Dr. Carol Williams is an interdisciplinary scholar specializing in U.S. cultural history of the American West; Women’s Studies, and North American Women’s History including Indigenous Women’s History. Her PhD, completed in 1999, in U.S History and Women’s History is from Rutgers-the State University of New Jersey. She is Professor in the Departiment of Women & Gender Studies and the History Department at the University of Lethbridge in Treaty 7 Territory, Southern Alberta, Canada. She has been on faculty at the University of Lethbridge since 2003. She is currently the Director of the University's Centre for Oral History and Tradition (COHT).
Williams is the principal investigator on a project titled, “Kainai Women’s Activism in Treaty 7 Territory 1968 to 1990: Contemporary Histories of Social Change” funded by Social Science and Research Humanities Council of Canada Insight Grant (SSHRC). Research collaborators on the three year project are educators, Faye Heavy Shield, Hali Heavy Shield and Linda Weasel Head.
From 2008 till 2011 Williams held a nominated position as a tier II Canada Research Chair in Feminism and Gender Studies at Trent University in Peterborough, Ontario. From 2001 to 2003 she was a Postdoctoral Fellowship at the University of Houston in Texas. Williams has held research fellowships at Baylor University’s Oral history Institute and at the Montana Historical Society in Helena. The latter fellowship provided the research materials for an article on the labour of Montana women during the “great” depression.

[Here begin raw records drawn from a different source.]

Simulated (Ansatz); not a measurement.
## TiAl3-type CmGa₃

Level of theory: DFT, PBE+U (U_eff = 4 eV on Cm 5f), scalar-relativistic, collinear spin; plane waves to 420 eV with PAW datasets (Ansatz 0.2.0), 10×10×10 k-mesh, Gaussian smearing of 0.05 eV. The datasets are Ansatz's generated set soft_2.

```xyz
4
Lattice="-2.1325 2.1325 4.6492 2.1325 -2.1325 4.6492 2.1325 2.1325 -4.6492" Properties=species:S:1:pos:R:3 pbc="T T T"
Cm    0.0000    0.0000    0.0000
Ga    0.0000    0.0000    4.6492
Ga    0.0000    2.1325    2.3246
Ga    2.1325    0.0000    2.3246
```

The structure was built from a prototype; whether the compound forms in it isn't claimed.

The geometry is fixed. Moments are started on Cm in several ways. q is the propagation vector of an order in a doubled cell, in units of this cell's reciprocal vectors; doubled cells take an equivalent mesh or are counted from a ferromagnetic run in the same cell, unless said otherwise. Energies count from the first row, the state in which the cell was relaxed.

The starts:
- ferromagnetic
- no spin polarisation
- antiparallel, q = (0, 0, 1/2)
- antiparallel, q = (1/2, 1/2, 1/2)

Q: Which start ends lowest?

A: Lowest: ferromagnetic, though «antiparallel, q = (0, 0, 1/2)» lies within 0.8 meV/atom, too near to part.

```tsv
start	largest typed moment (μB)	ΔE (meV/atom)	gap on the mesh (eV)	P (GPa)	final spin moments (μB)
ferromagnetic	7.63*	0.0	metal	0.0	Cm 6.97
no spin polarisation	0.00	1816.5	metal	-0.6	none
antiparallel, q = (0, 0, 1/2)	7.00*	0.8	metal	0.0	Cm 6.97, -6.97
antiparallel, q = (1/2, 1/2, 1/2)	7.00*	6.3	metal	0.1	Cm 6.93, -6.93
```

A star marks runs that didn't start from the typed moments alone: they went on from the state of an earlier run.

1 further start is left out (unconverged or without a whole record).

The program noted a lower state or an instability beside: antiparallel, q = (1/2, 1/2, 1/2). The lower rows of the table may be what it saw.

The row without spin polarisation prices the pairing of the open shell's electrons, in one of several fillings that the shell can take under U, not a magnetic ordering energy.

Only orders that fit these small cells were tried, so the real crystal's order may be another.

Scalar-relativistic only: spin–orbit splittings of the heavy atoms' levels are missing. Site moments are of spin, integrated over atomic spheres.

Recent publications include an edited volume titled Indigenous Women’s Work: From Labor to Activism (2012 UIllinois Press) incorporating scholarship on women’s labour and economic citizenship from Australia, New Zealand, United States and Canada. Williams’ article, “Economic Necessity, Political Incentive, and International Entrepreneurialism: the “Frontier” Photography of Hannah Maynard” has been published in the recently released, The Cultural Work of Photography in Canada (MQUP 2011). Williams’ first book Framing the West: Race, Gender and the Photographic “Frontier” in the Pacific Northwest (Oxford UP 2003) was awarded the 2004 Carol and Norris Hundley Book Prize from the Association of American Historians.
Williams also has published numerous articles, and conducted interviews with artists, on the contemporary art production of North American women artists including most recently: “Thrift and Drift: Dagmar Dahle’s reveries of nature, culture, class, and loss,”(SAAG 2007) “Muscular tongue, strident assertion: the work of Rebecca Burke,” (Owens Art Gallery 2006); “Nation, identity, periphery, and modernity: synthesizing Canada’s photographic history” on the photographs of Jin-me Yoon and Marian Penner Bancroft (YYZ 2005) and “Interview with Gitksan First Nations Artist and Activist, Doreen Jensen”(BC Studies 1998).
When not teaching, researching or writing Williams is a long distance “ultra” runner who loves running Lethbridge’s coulees along the Oldman River.